Barak loosens 'West Bank settlement freeze'

Defense Minister Ehud Barak has loosened some of the restrictions on changes to existing Jewish homes in Judea and Samaria.
Defense officials said that language in the order had been changed to allow council heads to issue permits for renovations, as long as it did not allow additional apartment units to be added to a building, but simply modified existing ones.

Council heads can also issue permits for changes in building plans in structures that are already under construction, but the same restriction against additional apartment units applies.

Permits can be granted for infrastructure work within the populated areas of a settlement, but not around its perimeter.

In addition, planning work for additional construction in settlements can continue, but those plans will not be authorized during the moratorium.

Efrat Council chairman Oded Raviv [should be Ravivi. CiJ] immediately attacked the change, which he said was only cosmetic in nature.

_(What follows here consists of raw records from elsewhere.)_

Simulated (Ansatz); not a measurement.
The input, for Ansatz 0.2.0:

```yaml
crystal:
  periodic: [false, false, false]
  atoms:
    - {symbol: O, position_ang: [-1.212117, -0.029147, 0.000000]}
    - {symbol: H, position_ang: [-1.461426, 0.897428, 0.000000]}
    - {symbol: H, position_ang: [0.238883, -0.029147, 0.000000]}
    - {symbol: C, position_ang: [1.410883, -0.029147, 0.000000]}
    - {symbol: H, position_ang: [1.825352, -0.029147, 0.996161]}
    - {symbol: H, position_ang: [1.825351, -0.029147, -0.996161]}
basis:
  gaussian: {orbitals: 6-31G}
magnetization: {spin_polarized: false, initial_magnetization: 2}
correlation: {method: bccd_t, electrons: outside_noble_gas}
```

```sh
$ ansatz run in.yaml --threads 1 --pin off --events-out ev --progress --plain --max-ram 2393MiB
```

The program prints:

David Ha'ivri, executive director of the Shomron Liaison office, said the change showed that certain aspects of the moratorium were illegitimate.
Without seeing the precise language of the order (for example, can I add a room onto an existing house), it's hard to say whether Barak's change is substantively relevant. But what is relevant here - and it's good news - is that either Barak is feeling pressure to modify the order, or that the government is waking up to the fact that the freeze is only harming Israelis and not pushing 'negotiations' ahead, or both. And any one of those three possibilities is good news.

1 Comments:

At 3:33 PM, Blogger NormanF said...

I think its the active non-cooperation and resistance of revanants that forced Barak to back down. He didn't do it out of the goodness of his heart. Now they need to escalate the pressure to get the freeze terminated.